"The court martial of the man who may have put U.S. military secrets in the hands of Osama bin Laden started today, the so-called WikiLeaks trial."
This is, indeed, the prosecution's point of view, but there is as yet no persuasive showing that that there were any militarily useful secrets, or that they got into the hands of Osama bin Laden. For major networks to call it the "Wikileaks trial," is misleading, since Wikileaks is not on trial -- but it is, very likely, targeted by the U.S. government.
ABC News gave a similarly slanted, 15 second report on the trial, headlined: "Bradley Manning Wikileaks Trial Begins." The Drudge report just calls the whole thing "Wikitrial."
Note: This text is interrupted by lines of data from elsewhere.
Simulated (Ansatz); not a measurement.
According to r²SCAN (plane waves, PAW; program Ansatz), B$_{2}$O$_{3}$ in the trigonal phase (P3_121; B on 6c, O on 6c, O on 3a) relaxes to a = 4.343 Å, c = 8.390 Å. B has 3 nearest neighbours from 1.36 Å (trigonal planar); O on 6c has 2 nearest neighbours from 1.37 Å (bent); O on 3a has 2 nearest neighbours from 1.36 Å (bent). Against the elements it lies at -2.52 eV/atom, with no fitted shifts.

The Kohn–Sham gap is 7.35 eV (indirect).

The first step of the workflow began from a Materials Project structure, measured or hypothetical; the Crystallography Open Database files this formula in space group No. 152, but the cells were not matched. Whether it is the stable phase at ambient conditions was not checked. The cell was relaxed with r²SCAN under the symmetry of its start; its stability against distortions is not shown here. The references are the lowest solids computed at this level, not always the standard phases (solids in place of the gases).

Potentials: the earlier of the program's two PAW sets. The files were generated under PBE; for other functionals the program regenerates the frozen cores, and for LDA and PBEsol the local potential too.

Detailed comment on mainstream media coverage, its failings and biases, is available from FAIR (Fairness and Accuracy in Reporting, fair.org) on the FAIR blog.
This Military Trial
Threatens Basic American Freedom
Writing in the New York Times on March 13, celebrated First Amendment lawyer Floyd Abrams said in an op-ed column, in reference to the Manning case:
"And what could be more destructive to an informed citizenry than the threat of the death penalty or life imprisonment without parole for whistle-blowers?"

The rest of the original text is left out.